Benchmarks#

Several benchmarks are provided for the algorithms in SOCKS using sacred as an experimental framework. Sacred enables repeatability by specifying a configuration, controlling randomness, and tracking experiment runs.

kernel_sr: Stochastic reachability benchmarks.
kernel_sr_max: Maximal stochastic reachability benchmarks.

Running Benchmarks#

Tip

It is strongly recommended to read the sacred documentation before using the benchmarks.

Note

We are still investigating the best way to implement benchmarks.

See Adding Benchmarks for more information.

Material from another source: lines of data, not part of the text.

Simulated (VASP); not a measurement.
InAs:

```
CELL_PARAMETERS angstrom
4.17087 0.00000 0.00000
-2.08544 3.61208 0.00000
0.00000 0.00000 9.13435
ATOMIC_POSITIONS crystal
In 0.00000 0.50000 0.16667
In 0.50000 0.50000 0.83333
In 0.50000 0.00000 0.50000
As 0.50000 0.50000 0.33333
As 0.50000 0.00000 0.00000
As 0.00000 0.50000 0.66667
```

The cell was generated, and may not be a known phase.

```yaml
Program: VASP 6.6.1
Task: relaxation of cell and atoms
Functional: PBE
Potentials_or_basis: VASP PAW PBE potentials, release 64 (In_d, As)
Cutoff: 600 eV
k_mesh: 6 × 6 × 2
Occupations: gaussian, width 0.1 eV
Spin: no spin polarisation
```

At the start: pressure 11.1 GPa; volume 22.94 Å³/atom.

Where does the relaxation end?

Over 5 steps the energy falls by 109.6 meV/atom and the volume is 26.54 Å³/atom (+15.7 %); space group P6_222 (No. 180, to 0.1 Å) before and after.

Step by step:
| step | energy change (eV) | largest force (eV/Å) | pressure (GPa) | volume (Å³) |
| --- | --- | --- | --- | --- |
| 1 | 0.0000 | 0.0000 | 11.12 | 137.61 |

The benchmarks and examples can be run using the python ‘module’ syntax, i.e.:

python -m <benchmark>

This uses the default parameters and configuration for the experiments. To view the configuration for a particular experiment, use the print_config command after the experiment name, like so:

python -m <benchmark> print_config

You should see a description of all of the configuration variables that are available. Most algorithm parameters are controlled by the sacred config, and sacred allows for configuration updates to be specified at the command-line, making it easy to change parameters at run-time without having to modify the experiment file. To specify parameters, use the with syntax, followed by the configuration updates. For instance, to specify a particular seed, use the following command:

python -m <benchmark> with seed=0

You can also view the updates before running the experiment using the print_config command alongside the with <updates> syntax.

python -m <benchmark> print_config with seed=0

Understanding Benchmarks#

We have implemented a custom runner for benchmarks.

The runner calls the algorithm repeatedly until the result returned by the benchmark is within the 95% confidence interval for the data. This ensures the results are consistent and statistically accurate.

The code runs once, without recording the result, in order to initiate the caching and to warm up the CPU. The first run of a python script is known to be slow, since the code and resources have not yet been loaded into memory by the CPU. Thus, the first, initial run of the algorithm helps ensure accurate results. For further assurance, we run the benchmark suite twice before posting the results.

Important Points#

The sample generation is not included as part of the measured time. Since the algorithms are data-driven, having prior data is generally considered the normal mode of operation. Thus, we do not report the simulated data generation process time in the results.
The number of times the algorithms are run varies depending on how long it takes for the results to become statistically accurate.
We have implemented several caching mechanisms in the code to speed up benchmark runs. These are used outside the measured code, so they should have no effect on the results presented.
The error bars in the plots display the 95% confidence interval for the data, but are generally conservative (meaning wider than is probably true). In addition, it is important to understand that the empirical mean displayed by the data may lie outside the confidence interval, which is to be expected in certain cases.